Wow! So much packed into August. The week before the FR, I ran a summer camp:
"Week 5
Aug 8 - 11 (Mon – Thu)
Topic: Children as Producers, Actors, Dancers and Stage Crafters
Jr. group 9am – noon 4 – 7 year olds
Sr. group 1pm – 4pm 8 – 12 year olds
Using all 3 modalities, children will stage their own story with the help from their Friends from the Inner World. What fun to grow inward and express outward. There will be a performance gallery for parents to visit on the evening of the last day. Come and join the theatre. Let your imagination go happy and wild. Let this be your summer to remember, to shine, to share."
I only had the younger group go so we did our performance at the end of class on Thursday. Basically it was performance based and we worked together getting it ready (roadshow style). The kids did everything from design the scenery and paint it to costume design and script writing. I had 8 kids - 4 four year olds, a 6 year old and 3 seven year olds. It was really fun and rather exhausting in a very good kind of way. The parents loved our performance (I even got a big bouquet of flowers and thank you cards)

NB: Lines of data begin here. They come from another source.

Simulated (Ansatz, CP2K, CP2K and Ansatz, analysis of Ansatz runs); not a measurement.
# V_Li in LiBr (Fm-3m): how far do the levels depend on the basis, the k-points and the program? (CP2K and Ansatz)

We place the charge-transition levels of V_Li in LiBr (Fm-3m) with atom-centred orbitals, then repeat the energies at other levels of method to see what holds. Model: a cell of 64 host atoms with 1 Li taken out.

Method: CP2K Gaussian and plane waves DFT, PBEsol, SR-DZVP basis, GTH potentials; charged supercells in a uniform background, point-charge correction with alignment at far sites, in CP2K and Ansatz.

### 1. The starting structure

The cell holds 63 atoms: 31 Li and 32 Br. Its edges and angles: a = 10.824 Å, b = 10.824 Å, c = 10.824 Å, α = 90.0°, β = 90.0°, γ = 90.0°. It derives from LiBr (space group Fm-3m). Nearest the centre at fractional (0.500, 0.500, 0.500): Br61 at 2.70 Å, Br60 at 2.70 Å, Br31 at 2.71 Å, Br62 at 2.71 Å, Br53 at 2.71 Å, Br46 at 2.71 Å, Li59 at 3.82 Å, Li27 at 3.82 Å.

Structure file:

Then Friday, Kaet, Drew and I helped Dean with the window washing so we would have enough money to come. Saturday we packed and cleaned and left on our way. We all had great fun at the FR - as you all know. Kaetlyn and Drew struggled a bit as they didn't want to hang out with each other but they wanted to hang out with the same people. Although, I think Drew is a bit more active than the rest, anyway. They always wanted to sit around and talk and he wanted to be jumping on the trampoline and swimming and stuff like that. It was good to see him spending time with his uncles and Zach and Josh, too. Although sometimes his feelings were hurt. Rhiannon is going through withdrawl and holding it against me that she doesn't have more younger siblings... I think Jodi was in dog heaven - all that food dropped in the ground and all that time spend out of doors with us - beaches and all those new smells! She was such a good dog, I regretted that this is the first holiday we have taken her on.
We had a 1 sailing wait when we got to Nanaimo so we were on the 4:30 ferry. We had supper on the ferry and got gas in Abbotsford (thanks for the tip, Katie, it really was much cheaper there). And a gas tip for all of you: I used the premium plus for the van on the trip and we got more than 600km's to the tank. I have never got more than 450 - 500 before. So it was worth it in the long run (not to mention that it is better for the engine and you won't need as many tune ups). I used Husky/Mowhawk gas. We got into Vernon at midnight last night. Dean had to get up early this morning and left for Kaslo. I had a 3 hour nap this afternoon and am now quite recovered.
I did have some sad news just before we left. Dad, Doug and Evan told me that they are going to have sell our house. This was very sad news for me. I love this house (it is nothing fancy as Laura can attest to) but it suits us very well. Also - just the whole instability thing - and uprooting my kids and going back to renting from someone else. I had no clue it was coming. I cried most of the way home. I told Dean on the ferry but I haven't told the kids and I won't until it is inevitable. Talking to Dad today, he said he is going to try a few more things but not to count on it. I don't know if I am in denial or not, but right now it doesn't feel like it is really going to happen. I think something will happen and I won't have to move. I am glad they at least left it to the last minute to tell me so it didn't wreck the rest of my holiday.
I have been so grateful to have this house. It has enabled me to get involved with the Inner World School and be at home with my kids. It has meant the world to me. I hate constantly struggling with the basics of life - like a roof over my head and I wonder when it will ever end. I have loved working on my gardens and planning on how I will fix it up. I really don't want to move.
Enough sad stuff. I love this time of year in the Okanagan. It is bursting with abundance. Apples are coming ripe and peppers and melons and corn. Food is so plentiful, so yummy and so cheap. We went to Davison Orchards (an orchard that went to agri-tourism) and bought fresh corn and peaches and Drew and Rhiannon played in the park as I ate a basket of blackberries and looked over the valley. Beautiful, peaceful, restorative. Tomorrow we have an adult workshop at the Inner World School - "Courage". I think I could use that right now. I need courage to believe that even as the sparrows of the field are looked after, so will I.